The people behind Antithesis are the ones who pioneered DST (deterministic simulation testing) at FoundationDB. But what’s deterministic simulation testing?

To some, DST is a superpower. But for others, it just looks like some variant of automated testing. I’ll take a neutral stance here, and I’ll try to explain it without hyping it up.

As a developer, you likely won’t have the superpower to predict what might break your code. Not everything is observable, and it is very likely that your code might encounter a few “unknown-unknowns” in its lifetime.

Most systems are non-deterministic in nature. Every execution of your program is affected by external factors like clocks/timers, schedulers, networks, certain CPU instructions, etc., which introduce non-determinism.

Testing these systems can be a challenge. Traditional testing methods like unit/integration tests are limited in their ability to reproduce bugs. Some teams might have the resources to model and verify their systems through formal verification, but others likely won’t have the time and resources to follow the path of formal verification.

This is where DST (deterministic simulation testing) steps in. The best case study is FoundationDB, which I’ll be covering later in this article.

To understand DST, I encourage you to listen to Antithesis’ founder Will Wilson’s talk at StrangeLoop 2014, because he explains it better than I ever could.

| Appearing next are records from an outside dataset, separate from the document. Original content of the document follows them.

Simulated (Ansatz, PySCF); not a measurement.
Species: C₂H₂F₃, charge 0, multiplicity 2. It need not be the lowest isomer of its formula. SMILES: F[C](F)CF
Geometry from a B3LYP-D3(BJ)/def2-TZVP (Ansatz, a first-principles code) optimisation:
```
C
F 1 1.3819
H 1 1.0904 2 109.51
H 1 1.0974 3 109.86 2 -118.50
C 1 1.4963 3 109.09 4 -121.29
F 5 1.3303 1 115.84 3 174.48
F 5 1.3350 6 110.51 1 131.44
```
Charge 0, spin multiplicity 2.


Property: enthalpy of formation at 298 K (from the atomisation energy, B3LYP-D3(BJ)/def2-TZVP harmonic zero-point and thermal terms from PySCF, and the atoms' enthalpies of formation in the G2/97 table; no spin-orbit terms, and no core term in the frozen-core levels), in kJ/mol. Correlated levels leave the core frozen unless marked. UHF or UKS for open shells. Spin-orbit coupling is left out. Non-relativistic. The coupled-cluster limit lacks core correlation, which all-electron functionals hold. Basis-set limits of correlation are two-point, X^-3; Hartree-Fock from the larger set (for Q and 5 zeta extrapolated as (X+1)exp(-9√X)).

But if you’re lazy, here’s a short description: DST involves running your code on a single-threaded simulator, where most external interfaces that introduce non-determinism are mocked to make it deterministic. The simulator then tries to find bugs through injecting multiple faults, and these bugs can be reproduced deterministically based on the seed used for the run.

Isn’t this fault injection or chaos engineering? Well.. technically yes (to some extent), but where DST shines is that it allows for advancing time just like how time advancement works in DES (discrete event simulation). Discrete-event simulation (DES) models the operations of a system as a sequence of events in time, where each event occurs at a particular point in time, and marks a change of state in the system. One could say DST is an extended version of DES, but I’ll leave the interpretation up to the reader.

With the advantage of time advancement, you can simulate years of system behavior in shorter periods of time, which makes it highly effective for understanding system behavior and uncovering issues that become visible after a certain period of time has elapsed.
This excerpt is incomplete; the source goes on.